Schemas and SqlTransform in Beam

Beam has support for working with collections of data that conforms to a schema, and you can use SQL Transforms to transform this data. This feels a bit more like working with data in spark, but beam does not have the same level of optimization.

Here’s some imports. I’ll leave these in because beam’s docs are not great and I had to copy these out of a youtube video when I was learning to do this:


import apache_beam as beam
from apache_beam.transforms.sql import SqlTransform

import typing

from faker import Faker

Here is my schema class. Beam wants it to be a named tuple.

class Person(typing.NamedTuple):
    person_id: int
    name: str
    fave_color: str

And you have to register a coder for the class:

beam.coders.registry.register_coder(Person, beam.coders.RowCoder)

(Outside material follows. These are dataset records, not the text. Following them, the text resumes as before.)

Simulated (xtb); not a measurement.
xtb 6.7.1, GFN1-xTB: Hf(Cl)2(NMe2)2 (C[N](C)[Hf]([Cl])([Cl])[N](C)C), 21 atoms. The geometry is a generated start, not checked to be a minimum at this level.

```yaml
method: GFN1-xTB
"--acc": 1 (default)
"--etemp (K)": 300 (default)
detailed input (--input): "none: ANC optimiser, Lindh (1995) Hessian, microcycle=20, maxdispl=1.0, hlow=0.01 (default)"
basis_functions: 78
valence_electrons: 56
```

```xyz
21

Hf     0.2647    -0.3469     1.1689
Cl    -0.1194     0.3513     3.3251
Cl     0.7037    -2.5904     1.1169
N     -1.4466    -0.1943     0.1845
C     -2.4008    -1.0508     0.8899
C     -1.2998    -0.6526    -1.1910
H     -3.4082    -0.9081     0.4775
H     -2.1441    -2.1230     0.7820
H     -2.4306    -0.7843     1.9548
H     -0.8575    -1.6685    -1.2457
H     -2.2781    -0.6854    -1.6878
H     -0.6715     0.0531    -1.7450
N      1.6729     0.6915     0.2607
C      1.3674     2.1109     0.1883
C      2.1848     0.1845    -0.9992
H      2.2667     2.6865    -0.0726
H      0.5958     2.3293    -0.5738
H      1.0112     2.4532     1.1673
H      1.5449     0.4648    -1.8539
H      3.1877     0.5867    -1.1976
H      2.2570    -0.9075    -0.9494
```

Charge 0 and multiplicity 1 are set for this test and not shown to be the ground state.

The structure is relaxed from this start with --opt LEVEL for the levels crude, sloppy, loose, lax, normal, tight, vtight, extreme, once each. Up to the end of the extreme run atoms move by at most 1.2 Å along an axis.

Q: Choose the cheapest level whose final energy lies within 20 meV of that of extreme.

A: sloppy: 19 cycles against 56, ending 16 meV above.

And here’s an example showing some usage of the schema and a transformation:

with beam.Pipeline() as p:
    fake = Faker()
    people = (
        p |
        "get ids" >> beam.Create(list(range(10_000)))
        | "to people" >> beam.Map(lambda person_id: Person(
            person_id=person_id,
            name=fake.name(),
            fave_color=fake.color_name()
            )
        ).with_output_types(Person)
        | SqlTransform("""
            select fave_color, count(*) as `COUNT`
            FROM PCOLLECTION
            group by fave_color
        """)
        | "print" >> beam.Map(print)
    )